FALL 2017

Expanding Career Opportunities for PhDs in the Humanities:
Teaching at Community Colleges

Friday, September 29, 2017 at 12:30pm

Shalala Student Activities Center, Third Floor, Iron Arrow Room
For UM Humanities Faculty & Grad Students

  Listen to the Podcast

Kristin Borgwald, Associate Professor of Philosophy, Miami Dade College, Wolfson Campus

Lara Cahill-Booth, Assistant Professor of English, Miami Dade College, Kendall Campus

Stephanie Skenyon, PhD candidate in History and Dissertation Fellow at the Center for the Humanities, UM

This workshop, led by two UM PhDs in Philosophy and English and a PhD candidate in History, explores teaching careers at community colleges. The panelists will discuss the application process as well as share their expectations and experiences teaching at community colleges. Following brief presentations by the panelists, the workshop will shift to Q&A and group discussion.

Kristin Borgwald
is Associate Professor of Philosophy at Miami Dade College, Wolfson Campus where she has taught since 2010. Passionate about civic engagement, she has served on MDC grant teams for the AAC&U/NEH initiatives: Bridging Cultures to Form a Nation (2012-2014) and Citizenship Under Siege (2015-2016). She is also part of the Global Sustainability and Earth Literacy Learning Community at MDC and all of her courses are designated as such. She earned her PhD in Philosophy from the University of Miami in 2011.
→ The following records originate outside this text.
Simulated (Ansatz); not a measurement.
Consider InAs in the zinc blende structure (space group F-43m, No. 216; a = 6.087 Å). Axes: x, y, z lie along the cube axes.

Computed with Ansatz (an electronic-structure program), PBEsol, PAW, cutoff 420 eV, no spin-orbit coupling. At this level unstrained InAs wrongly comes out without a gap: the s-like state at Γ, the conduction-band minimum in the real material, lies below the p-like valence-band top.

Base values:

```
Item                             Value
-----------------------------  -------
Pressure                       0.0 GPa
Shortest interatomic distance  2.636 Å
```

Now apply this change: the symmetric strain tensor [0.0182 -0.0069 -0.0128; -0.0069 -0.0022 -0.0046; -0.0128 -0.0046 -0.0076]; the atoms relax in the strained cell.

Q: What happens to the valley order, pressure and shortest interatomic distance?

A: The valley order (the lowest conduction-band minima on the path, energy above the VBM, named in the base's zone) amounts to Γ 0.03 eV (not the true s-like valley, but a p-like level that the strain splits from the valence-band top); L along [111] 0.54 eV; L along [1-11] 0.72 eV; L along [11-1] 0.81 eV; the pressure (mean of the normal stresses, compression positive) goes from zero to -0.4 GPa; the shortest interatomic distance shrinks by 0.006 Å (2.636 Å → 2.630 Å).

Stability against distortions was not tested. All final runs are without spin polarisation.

Lara Cahill-Booth is Assistant Professor of English at Miami Dade College, Kendall Campus where she teaches courses in World Literature, Creative Writing, and Composition. She earned her PhD in English, with a specialization in Hemispheric Caribbean Cultural Studies, from the University of Miami in 2010. Her scholarship on cultural geography and Caribbean literature and performing arts has been published in TDR: The Drama Review, e-misférica, and Journal of Postcolonial Literature.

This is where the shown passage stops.